TABLE OF CONTENTS

    An important requirement for data infrastructure tools like WherobotsDB and Wherobots Cloud are that they integrate well with the technology ecosystems around them. In the world of spatial databases this includes geospatial visualization tooling. Being able to create maps with data from WherobotsDB is an important usecase for Wherobots Cloud so in this blog post I wanted to explore how to create collaborative web maps with Felt, providing data using the Felt API.

    For this map I wanted to integrate the Felt API with Wherobots Cloud so I could do some geospatial analysis using Spatial SQL and WherobotsDB then publish the results of my analysis to Felt’s beautiful web-based mapping tooling.

    I decided to use data from BirdBuddy, which publishes data about bird sightings at its smart birdfeeders to find the range of some of my favorite bird species.

    North American bird ranges

    You can follow along by creating a free account on Wherobots Cloud.

    Collaborative Web Maps With Felt

    Felt is a web-based tool for creating collaborative maps. Felt is bringing collaborative real-time editing functionality similar to what you’ve seen in Google Docs or Notion to the world of mapmaking. You can annotate, comment, and draw on the map, then share the results with anyone on the web you want with a single link to start collaborating.

    Felt has also invested in supporting a wide range of data formats for adding data to maps with their Upload Anything tool, a simple drag and drop interface that supports formats include Shapefile, GeoJSON, GeoTiff, CSV, Jpeg, etc. Felt also built a QGIS plugin so if you’re used to working with desktop GIS tooling you can easily export your project and layers to Felt’s web-based tooling via QGIS.

    Felt enables programmatically creating maps and layers as well as adding data to the map via the Felt API. We’ll be using the Felt API to upload the results of our analysis using Sedona to create and publish a map.

    Wherobots Cloud File Management

    Our data comes from Bird Buddy which makes a smart bird feeder than can identify bird species and (optionally) report their location.

    BirdBuddy screenshot

    Bird Buddy publishes its data as CSV files so we’ll download the latest data and then upload the file to our Wherobots Cloud instance via the "Files" tab. The free tier of Wherobots Cloud includes free data storage in AWS S3 which we can access within the Wherobots notebook environment using the S3 URL of the file.

    Wherobots Cloud file management

    Once you’ve uploaded a file you can click the copy file icon to copy the file’s S3 path to access the file in the Wherobots notebook environment. Note that these files are private to your Wherobots organization, so the S3 URL below won’t be accessible to anyone outside my organization.

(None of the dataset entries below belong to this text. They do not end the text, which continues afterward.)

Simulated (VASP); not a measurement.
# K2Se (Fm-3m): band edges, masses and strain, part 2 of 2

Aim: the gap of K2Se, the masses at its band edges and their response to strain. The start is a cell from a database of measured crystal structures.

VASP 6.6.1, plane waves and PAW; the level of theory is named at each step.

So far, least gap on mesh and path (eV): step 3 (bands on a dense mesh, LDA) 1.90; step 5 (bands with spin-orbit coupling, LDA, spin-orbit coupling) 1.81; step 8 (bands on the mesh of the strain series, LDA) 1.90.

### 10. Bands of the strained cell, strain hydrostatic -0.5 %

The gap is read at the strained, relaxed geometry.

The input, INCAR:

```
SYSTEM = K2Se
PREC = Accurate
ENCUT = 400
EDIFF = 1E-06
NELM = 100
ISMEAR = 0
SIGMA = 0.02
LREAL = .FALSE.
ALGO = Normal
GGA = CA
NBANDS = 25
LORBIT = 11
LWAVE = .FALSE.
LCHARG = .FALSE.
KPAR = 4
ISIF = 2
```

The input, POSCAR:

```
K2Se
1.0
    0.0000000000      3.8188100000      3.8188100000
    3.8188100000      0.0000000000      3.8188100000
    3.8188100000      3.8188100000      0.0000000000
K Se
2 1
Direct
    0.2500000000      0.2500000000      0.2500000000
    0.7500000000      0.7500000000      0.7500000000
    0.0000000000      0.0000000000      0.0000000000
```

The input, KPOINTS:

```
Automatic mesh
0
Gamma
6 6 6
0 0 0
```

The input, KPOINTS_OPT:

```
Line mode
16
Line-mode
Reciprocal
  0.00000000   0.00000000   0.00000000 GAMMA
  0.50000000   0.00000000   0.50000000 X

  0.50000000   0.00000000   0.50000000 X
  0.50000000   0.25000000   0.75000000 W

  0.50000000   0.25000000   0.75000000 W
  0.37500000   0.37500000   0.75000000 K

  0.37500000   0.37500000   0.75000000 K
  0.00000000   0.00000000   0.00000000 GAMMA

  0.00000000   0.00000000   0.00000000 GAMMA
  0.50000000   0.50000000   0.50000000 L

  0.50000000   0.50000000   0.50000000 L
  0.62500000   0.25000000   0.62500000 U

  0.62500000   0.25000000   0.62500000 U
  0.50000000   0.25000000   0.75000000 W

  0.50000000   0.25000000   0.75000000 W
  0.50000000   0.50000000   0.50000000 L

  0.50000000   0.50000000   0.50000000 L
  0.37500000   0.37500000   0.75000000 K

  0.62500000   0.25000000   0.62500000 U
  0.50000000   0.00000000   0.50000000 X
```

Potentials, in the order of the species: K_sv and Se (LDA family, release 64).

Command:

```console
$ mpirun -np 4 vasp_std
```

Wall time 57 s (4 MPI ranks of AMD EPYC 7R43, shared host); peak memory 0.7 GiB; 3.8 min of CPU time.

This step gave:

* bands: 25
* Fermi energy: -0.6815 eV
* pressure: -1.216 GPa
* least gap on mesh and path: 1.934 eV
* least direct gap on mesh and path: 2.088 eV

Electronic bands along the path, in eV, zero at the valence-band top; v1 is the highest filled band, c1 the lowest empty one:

    S3_URL = "s3://<YOUR_S3_URL_HERE>/birdbuddy/"

    Now we’ll load the BirdBuddy CSV data and convert it to a Spatial DataFrame so we can use Spatial SQL to find the range of each species.

    bb_df = sedona.read.format('csv').option('header','true').option('delimiter', ',').load(S3_URL)
    bb_df.show(5)

    Looking at the first few rows of the DataFrame we can see we have latitude and longitude stored as seperate fields, a well as information about the bird species.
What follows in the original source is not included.